Easy Parade Float Ideas

    by Ann Hudson

    About the Author

    Ann Hudson is a freelance writer who began her writing career working for a small community newspaper. While there, her work as a feature writer and a weekly columnist were honored. Hudson holds a bachelor's degree in journalism. She has been writing for more than 30 years.


    When time, manpower and money are not an issue, nearly anyone can create a parade float that is a detailed and impressive work of art. But, more often than not, those assets are limited. Coming up with ideas for parade floats that are simple in design and are not labor-intensive is not impossible, however. Working smarter, not harder, is the key. In some cases, a good concept is just as effective as an overabundance of bells and whistles.

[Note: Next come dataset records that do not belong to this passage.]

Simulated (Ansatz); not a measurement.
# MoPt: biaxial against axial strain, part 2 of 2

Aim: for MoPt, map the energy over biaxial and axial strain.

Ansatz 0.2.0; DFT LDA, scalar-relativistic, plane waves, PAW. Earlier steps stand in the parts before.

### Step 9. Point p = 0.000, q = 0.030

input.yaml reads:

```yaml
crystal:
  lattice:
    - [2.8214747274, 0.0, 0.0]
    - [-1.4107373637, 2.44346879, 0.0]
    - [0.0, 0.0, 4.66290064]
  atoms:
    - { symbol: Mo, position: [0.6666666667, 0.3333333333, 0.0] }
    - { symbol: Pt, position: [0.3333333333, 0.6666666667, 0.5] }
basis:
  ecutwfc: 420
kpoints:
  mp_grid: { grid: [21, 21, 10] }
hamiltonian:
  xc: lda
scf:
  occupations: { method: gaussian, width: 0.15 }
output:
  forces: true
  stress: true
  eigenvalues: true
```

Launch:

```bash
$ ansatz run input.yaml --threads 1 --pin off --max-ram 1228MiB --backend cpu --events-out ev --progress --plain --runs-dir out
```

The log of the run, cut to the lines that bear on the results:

    There are some materials specific to float building that can help to create a polished and professional-looking float with a minimal investment of time. Metal trailers can present some real challenges when it comes to attaching decorations. Magnetic tape can remedy this challenge. This tape is usually around 1/2 inches wide and comes in 100-foot rolls. The magnetic properties of the tape allow it to stick to the metal trailer and provide a means of attachment for all kinds of decorative items.

    Decorating Supplies

    Decorative items could include garlands, vinyl festooning, metallic fringe and foam board letters and shapes. These ready-made products also make for quick and simple float decorating. If both budget and time are matters of concern, it may be necessary to take a creative and homemade approach. As long as decorating can take place shortly before the parade, inexpensive supplies such as balloons and crepe paper streamers can be used to add color and a sense of movement.

    Scenes and Props

    A simple scene can provide an effective expression of a parade theme. For example, for a Christmas parade, you can create Santa's workshop simply by using a wooden table, a few chairs, toys, brightly wrapped gifts and participants in elf costumes. Depict a harvest theme with bales of hay, bushel baskets of real produce and live "harvesters" dressed in bib overalls and checked shirts.
    For scenes such as these, decorating the float will simply involve covering the trailer bed or wagon floor with artificial grass mats or floral sheeting and adding some kind of covering on the side of the wagon. This covering could be colorful fabric, metallic fringe or floral sheeting. The trick is to make sure to trim the covering so that the wheels of the wagon or trailer are concealed, but the covering does not drag on the ground or impede trailer movement. Garlands and festooning can also be added along the edge of the trailer for added pizazz. Other simple props can be made ahead of time, such as simple cardboard cut-outs that represent the theme of the float, which can be very effective. For example, cardboard cut outs of trees, flowers, or animals portray a nature theme. Trace the design on the cardboard, outline it with permanent black marker and fill in colors with acrylic craft paint.


    Different levels add visual interest to your float. These levels can be made with a variety of platforms covered with artificial grass or floral sheeting, or they may consist of simple wood and chicken wire frames. Tissues paper squares or giant tissue flowers provide color while concealing framework. Pushing the tissue paper squares into the chicken wire openings is a simple way to add color and texture. Create tissue paper flowers by folding the paper fan-style and securing at the center with a pipe cleaner. When the tissue paper layers are gently separated and spread apart, the blossom appears. Intersperse these flowers among the tissue paper squares for added detail.